As news of CERN's astonishing discovery of particles travelling faster than light reverberates around the globe, the role of code testing experts in the success of the nuclear research body's pioneering work was highlighted this week.

Coverity, which offers a suite of products to test source code for potentially critical software flaws, announced that it has been working with CERN.

Customer announcements would not normally be the business of Security Watchdog, but this one gives an interesting snapshot into the sheer scale and technological effort undertaken by those involved in the Large Hadron Collider (LHC) project.

Scientists at CERN oversee 600 million particle collisions every second designed to discover the secrets of the origins of the universe.

These experiments are conducted in the LHC, which is effectively a huge particle collider, generating around 15PB of data a year, equivalent to 15,000 standard disk drives.

CERN designed the ROOT program to store, analyse and visualise this data, so calling it 'mission critical' probably doesn't do justice to this piece of software's importance.

Enter Coverity's Static Analysis testing tool, which has been designed to find code errors early on in the development cycle when they are easier and cheaper to remove.

"ROOT is used by all 10,000 physicists, so software integrity is a major issue," said Axel Naumann, a member of CERN's ROOT Development Team. "A bug in ROOT can have a significant negative impact on the results of the LHC experiments and physicists' data analyses."
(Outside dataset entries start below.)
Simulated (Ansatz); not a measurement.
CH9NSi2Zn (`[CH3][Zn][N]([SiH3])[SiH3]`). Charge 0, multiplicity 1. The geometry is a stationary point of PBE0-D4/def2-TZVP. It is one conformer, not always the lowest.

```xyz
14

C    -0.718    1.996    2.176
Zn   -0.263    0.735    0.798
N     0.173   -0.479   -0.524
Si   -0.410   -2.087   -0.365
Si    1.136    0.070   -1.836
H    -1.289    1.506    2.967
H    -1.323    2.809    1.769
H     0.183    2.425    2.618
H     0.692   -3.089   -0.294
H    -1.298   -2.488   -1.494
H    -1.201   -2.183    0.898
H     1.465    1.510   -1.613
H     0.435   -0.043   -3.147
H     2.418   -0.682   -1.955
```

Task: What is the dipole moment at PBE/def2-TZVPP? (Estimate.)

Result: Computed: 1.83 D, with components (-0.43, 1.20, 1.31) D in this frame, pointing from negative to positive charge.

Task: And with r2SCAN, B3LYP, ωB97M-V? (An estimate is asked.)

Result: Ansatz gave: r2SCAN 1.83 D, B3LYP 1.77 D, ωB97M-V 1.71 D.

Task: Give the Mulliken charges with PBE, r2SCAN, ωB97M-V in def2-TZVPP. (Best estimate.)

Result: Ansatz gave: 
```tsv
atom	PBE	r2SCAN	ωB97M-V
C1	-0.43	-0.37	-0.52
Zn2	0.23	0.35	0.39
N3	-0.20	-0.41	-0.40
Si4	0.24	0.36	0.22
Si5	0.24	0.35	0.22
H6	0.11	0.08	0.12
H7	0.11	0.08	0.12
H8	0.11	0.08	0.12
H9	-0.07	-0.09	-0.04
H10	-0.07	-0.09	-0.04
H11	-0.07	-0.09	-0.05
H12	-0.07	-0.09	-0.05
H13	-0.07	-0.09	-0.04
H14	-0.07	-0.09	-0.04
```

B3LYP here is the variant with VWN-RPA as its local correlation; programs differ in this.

Coverity found over 40,000 defects in the software, which presumably could have severely compromised this costly project as it has been rolled out across all LHC applications, which means a total of 50 million lines of code.

At a very basic level, of course, this case should highlight the importance of rigorous code checking to business customers.

Let's just hope the apparent discovery of a particle travelling faster than light is not the result of a coding error by the CERN team.